Fairness in the distribution of scarce healthcare resources - a hybrid approach
This research addresses how considerations of fairness can be incorporated into decision-making, specifically when deciding how to distribute scarce healthcare resources. The research outlines a hybrid approach between two major theories of fairness, with the aim of creating tools to help institutions incorporate notions of fairness consistently and coherently when deciding how to distribute resources. A reviewer wrote, ‘This is a clear, interesting, and insightful essay’ and praised the easy to follow and compelling analysis.
This thesis relates to our research direction on global priorities research.
James is a moral philosopher by training. His prior work has sat quite centrally in the normative domain, but he has spent the last year looking at how to apply his skills and ideas to practice, in particular bioethics. He now plans to shift his focus entirely in that direction, though he also has interests in resource allocation in other domains.

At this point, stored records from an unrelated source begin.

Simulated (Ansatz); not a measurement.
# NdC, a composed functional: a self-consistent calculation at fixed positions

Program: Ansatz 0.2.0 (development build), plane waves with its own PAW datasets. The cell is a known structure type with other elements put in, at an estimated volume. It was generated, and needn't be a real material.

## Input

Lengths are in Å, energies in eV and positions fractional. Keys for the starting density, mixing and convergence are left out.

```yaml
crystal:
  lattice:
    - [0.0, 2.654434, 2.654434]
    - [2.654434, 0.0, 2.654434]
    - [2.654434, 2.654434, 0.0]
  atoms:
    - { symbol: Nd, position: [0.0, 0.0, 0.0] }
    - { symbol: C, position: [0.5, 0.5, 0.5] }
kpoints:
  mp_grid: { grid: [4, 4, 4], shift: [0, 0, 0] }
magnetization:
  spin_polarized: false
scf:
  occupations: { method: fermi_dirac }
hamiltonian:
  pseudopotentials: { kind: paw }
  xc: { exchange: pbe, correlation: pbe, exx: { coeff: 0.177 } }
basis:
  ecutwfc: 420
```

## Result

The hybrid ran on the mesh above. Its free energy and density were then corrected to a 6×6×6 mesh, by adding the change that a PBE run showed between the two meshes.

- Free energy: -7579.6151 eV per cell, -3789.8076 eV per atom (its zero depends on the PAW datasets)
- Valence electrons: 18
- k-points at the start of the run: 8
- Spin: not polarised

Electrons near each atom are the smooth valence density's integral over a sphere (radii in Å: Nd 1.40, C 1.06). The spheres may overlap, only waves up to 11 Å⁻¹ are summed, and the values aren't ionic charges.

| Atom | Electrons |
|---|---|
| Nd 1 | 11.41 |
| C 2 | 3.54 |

What was your thesis topic?
My thesis focuses on issues surrounding moral aggregation, especially as they pertain to distributing resources fairly. Questions of moral aggregation are about whether, and when, it is right to allow many small benefits to aggregate and outweigh fewer larger benefits. For instance, ought we to save many from mild impairments, such as back pain, or a few from much more serious impairments, such as paralysis? I develop and defend a version of a view called limited (or partial) aggregation. Limited aggregation uses considerations of fairness and respect for individuals’ personal perspectives, to put constraints on when aggregation is permitted.
This paper forms a chapter of the wider thesis. It looks at two competing accounts of fairness with different implications for aggregation and resource allocation and demonstrates their compatibility. This is an important finding as it allows us to avoid a number of problems with either view taken separately and gives decision-makers more tools for analysing what we ought to do.
In what ways do you think your topic improves the world?
Deciding how we ought to weigh benefits and harms alongside considerations of justice and fairness is absolutely vital in determining how we allocate resources and set priorities. EA has a reputation for being utility maximising but (as has become quite clear recently) we might want to maximise utility within side-constraints. Establishing a systematic way to do so enables us to make better and more transparent decisions.
In its application to healthcare, this approach can guide commissioners and policy-makers in determining healthcare priorities. Alongside colleagues at the Ethox Centre we are already beginning to draft an “Ethical Framework” to ensure efficient, fair, and consistent decision-making in health along these lines.
In what ways have you changed your mind since you finished writing it?
Before working on my PhD I was definitely happier with utility maximising approaches to resource distribution and equated such approaches with doing more good. I always felt that other accounts seemed unable to provide appropriate constraints without losing their sensitivity to the importance of the large potential impacts. This has shifted now. I can see how constraints can be integrated into maximising accounts preventing some of the worst excesses of such approaches whilst recognising the significance of large-scale problems.
What recommendations would you make to others interested in taking a similar direction with their research?
For those interested in bioethics research in particular, or moving their work in that direction, I would advise starting early. Don’t think that you need a huge background of knowledge or that you need to wait for opportunities to come along. I’d advise engaging with others early: don’t feel afraid to message researchers and institutions whose work sounds interesting, or you think might be related to your own work. Be prepared for no responses and responses that go nowhere or take a long time to get off the ground. There is always an element of luck in whose working on what, at what time etc., so contact lots of people and don’t be disappointed if they do not get back to you.